One charter-school plan clears panel; 2 fall short

North Little Rock School District Superintendent Kelly Rodgers (from left), Assistant Superintendent Beth Stewart, Micheal Stone and other district officials are sworn in Wednesday before speaking against the Capitol Lighthouse Charter School.
North Little Rock School District Superintendent Kelly Rodgers (from left), Assistant Superintendent Beth Stewart, Micheal Stone and other district officials are sworn in Wednesday before speaking against the Capitol Lighthouse Charter School.

An Arkansas Department of Education panel approved on Wednesday the Exalt Academy of Southwest Little Rock charter school for opening next year but denied two other school plans proposed for North Little Rock and Springdale.

The new Charter Authorizing Panel - made up of six Education Department leaders and led by Education Commissioner Tom Kimbrell - also approved the opening of KIPP Blytheville Collegiate High School, which will start next summer with up to 90 ninth-graders.

The school is not considered a new charter school but rather an expansion of the existing Blytheville College Preparatory School, a middle school that is part of the KIPP Delta Public Schools charter system.

Four more charter-school applications are on the table for action today when the panel reconvenes at 8:30 a.m. Those four include a proposed school on Rahling Road in west Little Rock, as well as schools in Redfield, Osceola and Sunset, which is in Crittenden County.

Act 509 enacted by lawmakers earlier this year made the Education Department the authorizing body for publicly funded, independently operated open-enrollment charter schools.The state Board of Education served in that role for more than 10 years.

The panel’s decisions are subject to review by the Education Board if requested by charter-school planners or the leaders of school districts affected by an approved school.

Mary Perry, the Education Department’s charter-school liaison, said Wednesday that the Education Board has the discretion to decide whether to rehear any appeals. Any requests would be made to the board in December, and any hearing would be conducted in January, Perry said.
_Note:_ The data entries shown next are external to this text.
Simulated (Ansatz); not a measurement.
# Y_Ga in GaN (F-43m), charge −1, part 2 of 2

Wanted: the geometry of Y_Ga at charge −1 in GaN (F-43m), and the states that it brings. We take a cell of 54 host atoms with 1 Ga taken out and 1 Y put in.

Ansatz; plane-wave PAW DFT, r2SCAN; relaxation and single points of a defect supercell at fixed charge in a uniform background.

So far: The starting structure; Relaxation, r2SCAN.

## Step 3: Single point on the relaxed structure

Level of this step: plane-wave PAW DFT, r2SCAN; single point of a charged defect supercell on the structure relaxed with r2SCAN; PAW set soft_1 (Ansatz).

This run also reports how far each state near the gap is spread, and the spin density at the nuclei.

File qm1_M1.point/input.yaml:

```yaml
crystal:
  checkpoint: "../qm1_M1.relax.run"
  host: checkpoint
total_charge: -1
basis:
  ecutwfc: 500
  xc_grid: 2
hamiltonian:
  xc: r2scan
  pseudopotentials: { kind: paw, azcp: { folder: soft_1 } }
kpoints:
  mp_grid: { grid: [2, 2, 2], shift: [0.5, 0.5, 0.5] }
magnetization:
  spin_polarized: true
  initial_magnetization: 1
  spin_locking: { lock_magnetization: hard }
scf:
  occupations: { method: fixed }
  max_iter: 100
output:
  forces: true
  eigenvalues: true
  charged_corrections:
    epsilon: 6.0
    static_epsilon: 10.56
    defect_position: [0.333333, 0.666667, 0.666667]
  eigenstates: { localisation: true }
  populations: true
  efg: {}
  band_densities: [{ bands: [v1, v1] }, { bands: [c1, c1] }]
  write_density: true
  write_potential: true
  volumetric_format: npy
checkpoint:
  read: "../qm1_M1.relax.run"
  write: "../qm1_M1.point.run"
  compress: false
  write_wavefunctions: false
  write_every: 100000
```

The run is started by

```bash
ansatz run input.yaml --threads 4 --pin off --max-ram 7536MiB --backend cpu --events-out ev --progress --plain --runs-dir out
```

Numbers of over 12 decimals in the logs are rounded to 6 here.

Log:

The panel voted 6-0 Wednesday to approve Exalt Academy of Southwest Little Rock over objections of the Little Rock School Board. The charter school will open to as many as 180 kindergarten-through-second-grade children at a former private school at 6111 W. 83rd St., just off Geyer Springs Road. Eventually the school will expand to the eighth grade and up to 540 pupils.

Exalt Education Inc., the sponsor of the school, already operates Little Rock Preparatory Academy, which has a kindergarten-through-fourth-grade campus at 1616 Spring St. in Little Rock and a fifth-through eighth-grade campus at 4520 S. University Ave ..

“Our mission is to prepare students from low-income homes for competitive colleges and advanced careers,” Exalt Education founder and Chief Executive Officer Benjamin Lindquist told the panel.

“We do that by providing them with a liberal-arts education, by enabling them to close the achievement gap with their more affluent peers by ensuring that they master the core subjects, and by helping them develop the key behaviors and attributes needed for success in their communities.”

Lindquist said the Exalt organization is young, but it is having a transformative effect on the lives of children.

Some features of the new academy include a 220-day school year as compared with the traditional 178 days. The school day for students will be from 7:30 a.m. to 4 p.m. Two teachers will be assigned to the core academic classrooms to create a smaller 1-to-15 teacher-to-pupil ratio and provide more individualized instruction to the children, some of whom are likely to be non-native English language learners.

Additionally, pupils will be tested every five to 10 lessons to determine whether each has mastered skills and concepts. A behavior-management system has been created that doesn’t punish pupils but affirms and rewards appropriate behavior.

The school plan also describes teacher training programs and an employee bonus system that is based in part on student academic growth as shown on Northwest Evaluation Association tests.

Dennis Glasgow, the Little Rock School District’s associate superintendent for accountability, relayed to the panel the Little Rock School Board’s conclusion that the school doesn’t offer any true innovations. He said the school application gave very little description about student use of technology, while the Little Rock district is working to provide laptop computers to all fourth- and fifth-graders in the district within the next two years.

The charter school’s proposed budget did not include an English-as-a-second-language instructor even though the school planners want to serve Hispanic children in the community, he said. The school doesn’t plan to hire its own special education faculty. It plans, instead, to contract with a private company to provide those services, Glasgow said.

He also said the school has not budgeted for school-bus transportation for students, possibly preventing low-income families from getting to school.

SCHOOLS DENIED

The charter school authorizing panel voted 5-1 to deny the proposed Capitol Lighthouse Charter School, planned for up to 750 students in kindergarten through 12th grades in a four-story building at 1800 N. Maple St. in North Little Rock.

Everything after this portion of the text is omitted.